With Bob Iger back as CEO of the Walt Disney Company, changes are already underway as the old boss returns to the office.
A memo sent to employees on Monday announced that a top executive of Disney’s Media and Entertainment Distribution unit would be leaving the company. Kareem Daniel, who was axed on Monday, had worked closely with Bob Chapek, the just-jettisoned former CEO who was Iger’s replacement for a two-year stint that ended Sunday with the former top exec’s return to the House of Mouse. Daniel had been with Disney since 2006 and was appointed to his most recent post by Chapek in October 2020.
Iger’s day one plan appears to be the reorganization of DMED—essentially undoing Chapek’s work on the department. This was one of the ousted exec’s signature initial moves as CEO, but as Alexandra Canal with Yahoo Finance reports, Chapek’s DMED reorganization was controversial, upsetting to company veterans, and reportedly confused other staffers.
“Over the coming weeks, we will begin implementing organizational and operating changes within the company,” Iger wrote in a memo shared with the company. “It is my intention to restructure things in a way that honors and respects creativity as the heart and soul of who we are. As you know, this is a time of enormous change and challenges in our industry, and our work will also focus on creating a more efficient and cost-effective structure.”
While uncertainties are now flooding the Magic Kingdom regarding these reorganizations, investors seem to be thrilled about the shift back to the Iger golden years. Disney’s shares skipped upward Monday, despite having dipped more than 40% this year. Daniel’s ouster and Iger’s changes now throw Disney’s streaming strategy into question, as these operational changes directly impact the group organized under the Media and Entertainment Distribution. In his note, Iger added that he expects a new structure to take form in a matter of months.
The returning CEO also asked company executives Dana Walden, Alan Bergman, Jimmy Pitaro, and Christine McCarthy “to work together on the design of a new structure that puts more decision-making back in the hands of our creative teams and rationalizes costs.” While he noted that elements of DMED will remain, he centered storytelling as the core of the company.

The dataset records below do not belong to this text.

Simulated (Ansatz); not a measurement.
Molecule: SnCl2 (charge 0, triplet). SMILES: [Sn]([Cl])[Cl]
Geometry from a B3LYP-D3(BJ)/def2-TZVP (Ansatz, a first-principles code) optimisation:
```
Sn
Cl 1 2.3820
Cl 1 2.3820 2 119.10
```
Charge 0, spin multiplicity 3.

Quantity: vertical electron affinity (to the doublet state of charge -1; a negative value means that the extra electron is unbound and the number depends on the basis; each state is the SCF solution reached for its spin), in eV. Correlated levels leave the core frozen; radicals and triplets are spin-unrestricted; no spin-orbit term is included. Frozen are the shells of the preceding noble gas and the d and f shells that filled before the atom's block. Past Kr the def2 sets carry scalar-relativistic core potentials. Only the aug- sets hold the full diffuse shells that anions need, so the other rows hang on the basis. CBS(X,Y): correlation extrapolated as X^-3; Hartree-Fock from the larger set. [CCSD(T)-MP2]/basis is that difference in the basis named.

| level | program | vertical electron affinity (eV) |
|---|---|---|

“This is a moment of great change and opportunity for our company as we begin our second century, and I am so proud to be leading this team again,” Iger wrote. “I can’t say it enough: I’m incredibly grateful for the tremendous work you do each day, and for your commitment to maintaining the level of excellence Disney has always been known for.
“I know change can be unsettling, but it is also necessary and even energizing, and so I ask for your patience as we develop a roadmap for this restructuring,” he continued. “More information will be shared over the coming weeks. Until a new structure is put in place, we will continue to operate under our existing structure. In the meantime, I hope you all have a wonderful Thanksgiving holiday, and thank you again for all you do.”